Compensation for professionals who originate, package and trade commercial loans and securities is directly tied to deal volume. Base salaries are capped at about $250,000 and 75 percent or more of the bonus is transaction-based, notes Jeremy Banoff, senior director at FPL Associates, a Chicago-based recruiting and compensation consulting firm serving the real estate industry. For 2007, bonuses for all types of CMBS professionals shrank 20 percent to 40 percent as business dwindled late in the year, Banoff told eFinancialCareers.
"If you have a job, you should consider yourself lucky," Banoff adds. At most investment banks, he says, "There've been massive layoffs in the CMBS arena, across the board."
This year's compensation outlook rests on how the market fares from here. Banoff says compensation on the whole is expected to be flat or slightly higher than last year, depending how soon the market hits bottom and how rapidly it recovers. "Most people think that the first six months of '08 are going to be slow, but that things are going to pick up in the latter half of the year," says Banoff. Those expectations parallel the most popular scenario for the economy as a whole. Future fiscal and economic policy measures will help shape the outcome, he notes.
Until recently, commercial mortgage bonds were holding up far better than other mortgage derivatives caught up in the credit market meltdown. By this point, however, the CMBS market is clearly feeling the strain. Not one CMBS deal priced during January - the first month in its two-decade history that's ever happened, according to a Citigroup analyst cited by Reuters. Commercial mortgage bonds are trading at record high yield spreads over swaps and Treasuries, and an index of AAA-rated CMBS compiled by Merrill Lynch has posted a 4.7 percent loss so far this year. Stalled issuance and sinking prices reflect investors' reluctance to own anything but plain-vanilla bonds, along with concern that commercial property fundamentals - which still look strong on paper - are set to weaken in tandem with the U.S. economy.

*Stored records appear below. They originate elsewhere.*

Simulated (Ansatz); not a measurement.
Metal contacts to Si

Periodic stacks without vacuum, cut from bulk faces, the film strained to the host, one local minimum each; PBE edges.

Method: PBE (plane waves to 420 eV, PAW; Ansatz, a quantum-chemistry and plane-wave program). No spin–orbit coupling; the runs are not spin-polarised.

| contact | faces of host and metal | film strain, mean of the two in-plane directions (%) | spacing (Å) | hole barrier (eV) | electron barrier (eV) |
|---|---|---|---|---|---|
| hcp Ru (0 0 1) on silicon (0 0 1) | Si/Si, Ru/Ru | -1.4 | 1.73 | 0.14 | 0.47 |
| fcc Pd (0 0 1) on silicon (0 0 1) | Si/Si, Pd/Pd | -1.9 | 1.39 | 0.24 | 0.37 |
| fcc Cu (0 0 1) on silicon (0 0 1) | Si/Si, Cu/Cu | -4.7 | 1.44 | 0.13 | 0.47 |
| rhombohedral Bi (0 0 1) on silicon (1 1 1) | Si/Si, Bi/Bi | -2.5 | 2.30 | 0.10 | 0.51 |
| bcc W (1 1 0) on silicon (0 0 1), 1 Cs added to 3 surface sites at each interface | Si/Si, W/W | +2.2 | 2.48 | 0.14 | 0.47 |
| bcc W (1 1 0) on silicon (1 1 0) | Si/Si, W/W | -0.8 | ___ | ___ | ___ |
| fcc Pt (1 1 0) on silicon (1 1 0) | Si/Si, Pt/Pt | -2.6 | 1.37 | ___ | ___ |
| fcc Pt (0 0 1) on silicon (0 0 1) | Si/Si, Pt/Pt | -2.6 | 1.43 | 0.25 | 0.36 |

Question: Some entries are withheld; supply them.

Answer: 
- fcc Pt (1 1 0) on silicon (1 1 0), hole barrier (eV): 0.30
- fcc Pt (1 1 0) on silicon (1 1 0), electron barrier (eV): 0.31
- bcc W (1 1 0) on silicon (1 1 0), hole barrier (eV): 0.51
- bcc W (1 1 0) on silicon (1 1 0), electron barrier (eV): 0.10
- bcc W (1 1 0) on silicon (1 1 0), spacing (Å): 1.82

According to Bloomberg, Morgan Stanley and Bear Stearns sold $1.2 billion of bonds this week in 2008's first CMBS deal. Half of it was in the top-rated tranche, which priced to yield 6.75 percent. Loans backing the securities include a Nebraska shopping center, a Hilton hotel in Indianapolis, a mall in a Washington, D.C., suburb, and a GE health-care facility in Wisconsin. Kara McShane, Morgan Stanley's head of CMBS syndicate, told the newswire "clearly it is unusual" for the bank to complete no CMBS deal until mid-February.